A week ago it stopped cooling either compartment – opening/closing a door re-started it but it cuts out very quickly, there’s no effective cooling (even on superfreeze) and the fan is just moving ambient air. A power-off total thaw seemed to have done the trick but it has just gone again. We’ve lost confidence in it and don’t want to have the neighbours on permanent standby for their freezer capacity.
The pipework doesn’t allow the evaporator shroud to drop by very much (it can be pivoted forward somewhat but I don’t want to kink pipes) so access seems tricky. Within the shroud, I note that the heating wire isn’t as well laid-out as the pattern on the sticky backing suggests should be the case but that may be irrelevant as it’s been fine for nearly a decade. Searching the forum and reading the articles suggests that the defrost sensor/thermistor is among the potential culprits but exactly what that looks like and where it’s to be found is not obvious to me.
I’d appreciate any clues concerning how to keep this kit running as affordable replacements of broadly-equivalent capacity but similar dimensions seem very hard to find.
Thanks.
August 26, 2010 at 11:30 am #324534Kitten
ParticipantRe: Zanussi Vivo FF fails to hold temps after 1 week interva
Hello – I have the same model as you and mine is leaking water inside the freezer so ice builds up – can you tell me where the drainage pipe is so I can try this to see if it helps – thanks
August 27, 2010 at 8:59 am #324535Society
ParticipantRe: Zanussi Vivo FF fails to hold temps after 1 week interva
A power-off, total thaw should clear it – but it could be a long wait for the ice plug that has probably formed in the plastic drain tube to totally melt. This would be the easy approach if you have alternative cooling space available for a day or so (as long as possible to be absolutely sure the plug has completely melted) and I’d recommend it if you’re not totally happy with the following description.

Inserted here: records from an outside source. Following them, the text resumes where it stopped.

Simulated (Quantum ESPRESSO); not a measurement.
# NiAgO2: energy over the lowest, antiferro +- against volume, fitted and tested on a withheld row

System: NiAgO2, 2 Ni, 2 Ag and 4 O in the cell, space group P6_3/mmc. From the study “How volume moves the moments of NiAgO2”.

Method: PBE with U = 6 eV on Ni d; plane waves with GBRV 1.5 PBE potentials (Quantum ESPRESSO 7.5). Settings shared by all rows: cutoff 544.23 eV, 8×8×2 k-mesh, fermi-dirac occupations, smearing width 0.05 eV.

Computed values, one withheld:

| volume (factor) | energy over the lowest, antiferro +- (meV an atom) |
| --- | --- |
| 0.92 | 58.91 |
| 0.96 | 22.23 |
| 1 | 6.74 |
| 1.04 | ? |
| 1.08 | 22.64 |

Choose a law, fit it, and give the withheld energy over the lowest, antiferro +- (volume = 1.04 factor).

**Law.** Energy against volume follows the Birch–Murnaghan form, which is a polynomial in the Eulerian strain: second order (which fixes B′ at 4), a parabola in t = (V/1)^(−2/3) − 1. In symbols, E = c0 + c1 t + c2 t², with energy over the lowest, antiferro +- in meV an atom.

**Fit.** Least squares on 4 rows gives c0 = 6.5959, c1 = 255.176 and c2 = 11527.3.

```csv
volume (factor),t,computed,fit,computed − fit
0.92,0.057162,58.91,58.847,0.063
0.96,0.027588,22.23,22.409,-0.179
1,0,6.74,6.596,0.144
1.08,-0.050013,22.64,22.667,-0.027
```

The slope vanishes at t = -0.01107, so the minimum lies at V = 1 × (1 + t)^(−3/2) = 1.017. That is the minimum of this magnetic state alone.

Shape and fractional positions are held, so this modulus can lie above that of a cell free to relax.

We have now replaced the Vivo due to various other circumstances but, from memory, one could remove the internal rear wall-lining panel (couple of screws) and the shroud at the roof of the freezer compartment and then carefully allow the cooling unit to pivot down (avoiding tension on the heating wire that’d move it from its normal position). The melt-water would normally drain down to the bottom left (as you view it) where it passes through a transparent, flexible, “shotgun” plastic tube about 3″-4″ long that is pushed on to the plastic and just projects through a hole in the rear wall where I suppose the water is guided down to the evaporator tray on top of the compressor.
The lower, smaller barrel of the shotgun carries a small loop of the heating wire that should defrost the tube but which appears to be insufficient on occasion. Once you have ice remaining after a defrost it seems to act as a seed for growing a bigger lump of ice and it eventually becomes a permanent plug. When melt-water can no longer escape via the shotgun tube it simply overflows the “gutter”, runs down the rear wall behind the vertical shroud and onto the floor where it freezes and builds up. Letting the whole assembly move forward should allow you to push the shotgun tube off the rear and deal with the ice plug. It’s not easy to reach but it’s worth ensuring that the loop of heater wire goes right back into the tube as far as possible.
I found the thin sheet of plastic which forms the rear wall-lining to be a pig to refit accurately. It’s all a bit of a fiddle and I imagine that a professional could do it in a trice with confidence whereas we don’t know what liberties we can safely take and what we can get away with. If you’re lucky an expert may reply in this thread and make the task easier for you – but I hope you can follow my amateur, stumbling explanation.
As I say, we no longer have the Vivo and the small saving in running costs from having a modern, energy-efficient FF is, we have found, nowhere near sufficient compensation for having vastly reduced utility and interior space. We found nothing affordable to touch it. Good luck with resuming normal operation.